16/11/2001 12:36 am Fri

http://www.malaysiakini.com/Column/ 2001/11/2001111501.php3


CHIAROSCURO

Thursday November 15

Waking up to a familiar landscape

M.G.G. Pillai

1:08pm, Thu: It is an open secret that those who sit for public examinations could, for a fee, get the question papers in advance. The authorities turn a blind eye, if only because those who set the papers often held special coaching classes and give out as test questions what they would answer in the examinations.

In some instances, this was officially encouraged, like those who took the special university entrance examinations in Malaysian universities. My sons, when they sat for the SPM and STPM, would tell of the examination papers that could be got for a price.

I saw several papers, well after the result, and for which parents paid RM200 and more per paper. It is now taken as granted that the SPM and STPM papers are routinely leaked, and nothing is done about it.

It affects other examinations, too. There is not one public examination for which one cannot buy the examination papers in advance. This may not be true in every case but the average is good enough for a sub-industry to develop.

The authorities do not seem to care; they insist the papers are prepared in high secrecy, and do not investigate further. The papers are bought and sold well before they are due, and no one bothers about it.

Beyond reproach

It has become part of the landscape. The authorities spring to action when this practice is highlighted. As on Oct 29, when the Malay Mail reported that question papers for the Certificate of Legal Practice, which law graduates from foreign and private educational institutions must obtain before they could practise law, in July had been leaked. And had been for years.

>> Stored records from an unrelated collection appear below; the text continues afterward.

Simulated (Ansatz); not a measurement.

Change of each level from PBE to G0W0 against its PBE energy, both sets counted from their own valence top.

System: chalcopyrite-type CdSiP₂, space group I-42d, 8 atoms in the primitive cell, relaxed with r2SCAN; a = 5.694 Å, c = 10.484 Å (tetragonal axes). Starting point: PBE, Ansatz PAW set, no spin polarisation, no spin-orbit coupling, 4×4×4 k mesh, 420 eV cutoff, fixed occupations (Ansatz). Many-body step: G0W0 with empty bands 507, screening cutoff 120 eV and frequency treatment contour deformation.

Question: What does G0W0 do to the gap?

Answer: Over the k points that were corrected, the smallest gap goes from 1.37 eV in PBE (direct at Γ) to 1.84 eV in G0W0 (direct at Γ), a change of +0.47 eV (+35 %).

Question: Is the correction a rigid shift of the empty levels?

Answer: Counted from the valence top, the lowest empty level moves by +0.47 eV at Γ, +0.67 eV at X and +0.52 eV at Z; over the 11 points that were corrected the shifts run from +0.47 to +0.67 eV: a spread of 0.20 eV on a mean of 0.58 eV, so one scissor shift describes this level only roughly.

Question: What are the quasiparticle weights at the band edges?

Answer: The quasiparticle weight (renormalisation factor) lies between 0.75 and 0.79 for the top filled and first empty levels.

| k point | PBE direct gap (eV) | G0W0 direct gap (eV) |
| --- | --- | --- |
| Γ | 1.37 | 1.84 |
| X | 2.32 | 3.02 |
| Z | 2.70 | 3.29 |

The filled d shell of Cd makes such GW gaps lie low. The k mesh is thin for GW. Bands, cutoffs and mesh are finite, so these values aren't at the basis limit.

Few pass it the first time they sit; many get through only after their third or fourth attempt. This puts tension amongst the lawyers-to-be so high that they resort to bribery: the papers are not cheap but cost less than if they had to re-sit.

So, the Malay Mail report shocked many, said what most knew, but it passed without comment, as if the paper was naive to have reported what everyone else knew.

Not one minister called for an inquiry. Whether a Keadilan official called another a "pariah" in a closed-door meeting was deemed more important for them to comment. Apart from a few questions from opposition leaders as Lim Kit Siang of the DAP, it was ignored, until the Legal Profession Qualifying Board decided to punish those who sat for the CLP this year - those who passed or referred in one or two subjects - by ordering them to resit. But it did not say what it would do to check the persistent belief that the questions are routinely leaked and available at a price.

The CLP is to restrict new lawyers by making their entry as difficult and unfair as is possible. Nothing wrong with that. You must be prepared to pay the price, and that the examinations would be fair and above board. If they are not, as now, it denies you the constitutional right to property, which includes the right to earn a living.

This is why qualifying boards jealously regard their right to decide who could join the profession or trade. And why entrance to one is jealously guarded as a privilege. But you are right to assume they would conduct their affairs beyond reproach. The Legal Profession Qualifying Board did not. Why did they overreact to a press report, when they would surely have known of what it now wakes up to for years.